FARMINGTON — Humans haven’t had much luck reinventing the wheel over the ages, but it took just a few months for students at Foster Technology Center to rethink the windmill.
On April 27, the Foster Tech students finished third in the Maine Wind Blade Challenge, a competition that asked 45 teams from across the state to design and build their own wind blades. The event was sponsored by the Maine Composites Alliance, the Maine Wind Industry Initiative, and the Advanced Structures and Composite Center at the University of Maine at Orono.
The students from Foster Tech succeeded in the competition for one simple reason: Power. While some wind blades fell apart or generated little energy during the competition, Foster Tech’s design generated more voltage than all but one of their competitors.
“As soon as they started spinning, I got excited,” senior Lucas Goodwin said. “Once they started getting going I knew that we were in it to win it.”
Watching their wind blade spin in the breeze was the culmination of months of painstaking tinkering and troubleshooting. Like the other teams in the competition, the Foster Tech students were required to use particular types of foam, fiberglass and resins to construct the wind blades, but given free reign to create their own unique designs.

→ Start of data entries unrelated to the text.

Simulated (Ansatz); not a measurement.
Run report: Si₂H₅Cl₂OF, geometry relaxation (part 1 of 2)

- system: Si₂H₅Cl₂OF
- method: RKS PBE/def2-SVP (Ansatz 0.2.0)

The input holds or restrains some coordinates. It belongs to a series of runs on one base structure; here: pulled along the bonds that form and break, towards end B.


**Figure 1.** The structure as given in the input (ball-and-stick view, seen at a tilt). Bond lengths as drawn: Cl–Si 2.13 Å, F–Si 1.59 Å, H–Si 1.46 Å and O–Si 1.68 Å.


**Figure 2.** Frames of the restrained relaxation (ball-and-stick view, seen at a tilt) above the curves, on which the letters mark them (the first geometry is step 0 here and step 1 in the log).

Over several months, the students worked in the school’s composites workshop — and in physics class — to build the ideal wind blade. By conducting tests on a scale model, Goodwin eventually realized that a design similar to that of a household box fan would generate the optimal voltage. From there, the students began to tweak and twist the blades to catch just the right amount of air.
“If you have the angle really high, it’s going to catch a lot of air, but it’s not going to generate as much power,” senior Cameron Sennick said. “But if you have it flat, it won’t get up to speed quick enough — but it will generate more voltage. So you have to find that happy medium where it gets up to speed and generates the most voltage.”
The school’s composites teacher, John MacDonald, then helped the students construct the wind blades using high-tech composites. By infusing the foam and fiberglass blades with a plastic-like resin, the students created a composite material that strengthened the structure without adding significant weight.
“You introduce a hardening plastic,” Goodwin said. “It utilizes the strengths of each product to give an end product that has properties greater than the whole. It’s kind of like two plus two equals five.”
It’s that material alchemy — perhaps more so than designing an efficient wind blade — that excites Goodwin, Sennick and MacDonald. Next fall, Sennick will study construction management at the Wentworth Institute of Technology in Boston. Goodwin will enroll at the University of Maine at Orono, where he’ll study civil engineering and work at the Advanced Structures and Composites Center.
It’s highly likely that Goodwin and Sennick will work with composites in their careers, whether they pursue construction, renewable energy or the dozens of other specialties that have come to rely on strong, lightweight composites. With events such as the Maine Wind Blade Challenge sparking interest in composites, there’s no telling what the future could bring, MacDonald said.
“The composites industry is where they were in the ’70s with laptop computers. It’s an explosion — it’s just growing every year,” said MacDonald, who won the 2012 Teacher of the Year award from the Maine Composites Alliance. “The technology advances every year, and we’re just trying to promote its use and knowledge about it.”